The Burlington Hotel

If you live in the Bay Area, you could do Port Costa as day trip, but you’d miss its most endearing resident: The Burlington Hotel. The 1883 hotel has managed to make it this far without selling its soul to Restoration Hardware. Creaky floors, shared bathrooms (some rooms have private baths) and thrift store chic decor are not quite yuppie-friendly, and that’s what makes it so special. Its character is preserved and so pronounced, it practically speaks as you step foot into its captivating lobby. Upstairs, rooms bear names like Maude and Emma Sue in honor of the women who worked here back when it was a brothel.

Bull Valley Roadhouse

A meal at the Bull Valley Roadhouse will likely be the best food and drink you’ve had in a small town setting. Both the chef and the bar program come courtesy of The Slanted Door, which just this month won a James Beard award for Outstanding Restaurant of the Year. It’s housed in a wondrous space with rich decor that’s equal parts Gold Country Glam and Victorian Vogue. Start with an expertly-crafted cocktail in the sitting room-style lounge. The spirit selection is exceptional, referencing the Slanted Door more than its Contra Costa County peers. For dinner, ask to be seated on the atmospheric patio that calls to mind the hidden courtyards of New Orleans’ French Quarter. Portions are family-style and dishes like a slow roasted pork stew with tomatillos and chiles over cornmeal polenta belie any bias you may have about small town dining.

Warehouse Café

After dinner, grab a nightcap at Warehouse Café, a rollicking saloon and restaurant the size of Costco. The dimly-lit space is divvied up into a restaurant, bar and vintage shop (see Baron’s Boardwalk below). Pop-culture detritus permeates every wall and rafter, the most prominent being a massive polar bear encased in glass. The restaurant — whose character reminds me of a Gold Country Deetjen’s — serves lobsters plucked from a tank, steaks and an assortment of sandwiches and bar snacks. The u-shaped bar has slanted floors, 250 beers and a fun cast of characters. There’s also a handful of arcade games and a jukebox that streams a steady mix of classic country, rockabilly and The Ramones.

Baron’s Boardwalk

On your drive into town, you’ll spy a sign pointing the way to Baron’s Boardwalk, a wacky vintage store tucked into the back of Warehouse Café. If Pee-wee Herman and Vincent Price went into business together, this is the shop they’d open. The pop-culture repository sells kitschy-cool items like 50s clothes, tikis, old men’s magazines, KFC bucket lamps and a life-size Frankenstein.
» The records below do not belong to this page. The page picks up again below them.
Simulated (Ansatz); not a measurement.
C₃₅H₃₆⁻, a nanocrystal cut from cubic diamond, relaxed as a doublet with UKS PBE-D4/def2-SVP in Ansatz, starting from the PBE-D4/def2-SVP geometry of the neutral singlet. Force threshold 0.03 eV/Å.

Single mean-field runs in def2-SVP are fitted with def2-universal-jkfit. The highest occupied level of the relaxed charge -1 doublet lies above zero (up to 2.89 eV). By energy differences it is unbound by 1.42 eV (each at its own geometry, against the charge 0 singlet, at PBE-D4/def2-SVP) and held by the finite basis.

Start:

The Cafe at The Burlington Hotel

Thank god for Earl. After a night at the Warehouse Café, you’ll need his tender loving skillet bacon, served in a charming cafe that could double for Donna Reed’s kitchen. He originally took the space to process his local honey which you can get drizzled over a slice of his insanely delicious cornbread. Pair it with a cup of coffee or glass of vivid fresh OJ and catch up on the town’s gossip. Friendly locals and sunny picture windows overlooking the main street equal cafe perfection.


Theatre of Dreams

After breakfast, stroll across the street to Theatre of Dreams, a dazzling storefront that sells the festive art and craft of Wendy Addison. Her exquisite work is perfectly at home in Port Costa and could serve as the decor for an elaborate children’s fête thrown by Victorian era magicians.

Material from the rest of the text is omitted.